Journal

From Trash to Treasure

By March 24, 2019 No Comments

The pop-up farm on our roastery parking lot is a little green oasis in the industrial area of Port Melbourne.

We have heritage varieties of tomatoes, corn, zucchini, pumpkin, spring onion, beetroot, rainbow chard, spinach, silverbeet, flowers to attract beneficial insects and also a range of herbs like chives, basil, oregano and coriander, and all of this only takes up two parking spaces.

Biofilta and Australian Ecosystems, have collaborated with us to develop super-efficient compact pop-up farms. We often think that we have overcrowded cities,
but if you look at them from the lens of urban farming, we have huge amounts of space. We can flip cities into becoming super-efficient food growers.

Each year, caffeine-loving Aussies produce round 75,000 tonnes of coffee waste, most of it ending up in landfill where it contributes to the production of methane, a greenhouse gas. But coffee grounds don’t have to end up there; they can be composted and used to produce food.

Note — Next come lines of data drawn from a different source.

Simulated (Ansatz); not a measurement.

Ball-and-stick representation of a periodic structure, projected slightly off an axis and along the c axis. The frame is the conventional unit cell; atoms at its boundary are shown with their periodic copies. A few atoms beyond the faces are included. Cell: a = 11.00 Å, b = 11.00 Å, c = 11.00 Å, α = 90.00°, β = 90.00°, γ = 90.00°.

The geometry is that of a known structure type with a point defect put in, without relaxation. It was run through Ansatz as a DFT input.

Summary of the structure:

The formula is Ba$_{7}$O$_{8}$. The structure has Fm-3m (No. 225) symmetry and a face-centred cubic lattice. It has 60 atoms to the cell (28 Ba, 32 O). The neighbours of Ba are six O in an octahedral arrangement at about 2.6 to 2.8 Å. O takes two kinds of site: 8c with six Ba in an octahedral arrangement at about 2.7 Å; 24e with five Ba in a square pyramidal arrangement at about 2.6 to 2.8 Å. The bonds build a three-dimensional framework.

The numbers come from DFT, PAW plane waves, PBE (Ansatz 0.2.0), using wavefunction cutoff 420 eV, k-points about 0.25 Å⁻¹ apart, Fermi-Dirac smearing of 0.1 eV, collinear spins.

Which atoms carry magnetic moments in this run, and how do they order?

Our pop-up garden uses a mix of composted coffee grounds (rich in minerals and nitrogen), husks from the roastery (a good source of carbon), food scraps and a small amount of manure, to help produce around 300kg of food per year. With the World Health Organisation, recommending adults consume a minimum of 150kg of fresh fruit and veggies per year, it means that one of these pop-up farms could provide enough for two people for a whole year

We would like to see cafes and people around Australia embrace urban farming. We believe cafe’s that recycle coffee grounds to grow food will be on the cutting edge of sustainability, This initiative not only is good for the planet but with the sustainability movement becoming apart of the mainstream new attraction from customers will help expand business. We hope, in a few years, it will be common practice.